There are four correct participants in this puzzle, and smart ones they are indeed.
First, Pacifica of the Email Lions.
Second, Sue of the Blogspot Tigers
Third, Val also of theTigers.
Fourth, Bruce of the Email Lions.

Here is Bruce's entry which explains it very well.

--------------------------
CLOSE PROXIMITY both mean being close
CRIMINAL INTENT this is legit
FALSE PRETENCE a pretence is already false
FREE GIFT a gift is allegedly free and without conditions
OPENING GAMBIT a gambit is already an opening (in chess)
PHILHARMONIC ORCHESTRA two words for a large musical ensemble
PIN NUMBER should be PI number
SPOTLESSLY CLEAN spotless already beyond clean
UNEXPECTED SURPRISE already unexpected
--------------------------------------------
Other suggestion include: sherry wine, cash money, sudden impulse, join together. I could have added ATM machine, ABM missal, NATO organization or sum total..

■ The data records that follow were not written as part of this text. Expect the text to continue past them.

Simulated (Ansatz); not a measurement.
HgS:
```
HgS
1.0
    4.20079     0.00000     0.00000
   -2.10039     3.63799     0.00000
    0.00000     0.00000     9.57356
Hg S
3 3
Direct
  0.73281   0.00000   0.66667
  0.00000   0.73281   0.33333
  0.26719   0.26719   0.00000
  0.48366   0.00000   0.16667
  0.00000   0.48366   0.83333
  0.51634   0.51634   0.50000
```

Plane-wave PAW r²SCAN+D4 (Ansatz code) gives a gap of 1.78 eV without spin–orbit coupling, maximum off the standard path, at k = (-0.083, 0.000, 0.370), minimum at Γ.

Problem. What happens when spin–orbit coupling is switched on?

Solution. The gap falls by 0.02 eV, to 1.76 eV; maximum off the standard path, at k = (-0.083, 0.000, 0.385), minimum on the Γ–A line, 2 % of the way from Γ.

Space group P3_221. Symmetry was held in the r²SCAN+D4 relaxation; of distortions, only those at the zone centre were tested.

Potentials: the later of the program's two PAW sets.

Congratulations guys, you all win the grand prize of an ink pen.

DB
*******************

Change Your Mind

While persevering with a belief may be an epistemic virtue in some contexts, stubbornness is not and its presence does not render knowledge better.

Paul Faulkner
*****************
The tide comes in, the tide goes out. The only thing constant in life is change. But why is it that when we go to sleep we often wake up, and when we wake up in the morning we just go to sleep? People have been known to have dreams which reveal important truths. Why do they come in dreams and not in the light of daily thought?

A person who does not have a regular pattern of thought would probably qualify for being insane. And in that pattern is woven a system of thinking that includes what we know, what we believe and what we question. The daily routines of life keep us sane, I guess, or at least they keep our insanity under control.

Philosophers are those who think very deeply about things. They usually begin by doing something else. They are writers or scientists. They study mathematics, linguistics, psychology or some other field, and gradually work their minds into the rarified world of metaphysics. But along the road of trying to understand and define existence they arrive at points of contact where there has to be an idea expressed which formulates their thinking, a theorem, a touchstone to further thought and enquiry. But a true philosopher, like a true scientist, is gifted with the humility to be able to prove himself wrong.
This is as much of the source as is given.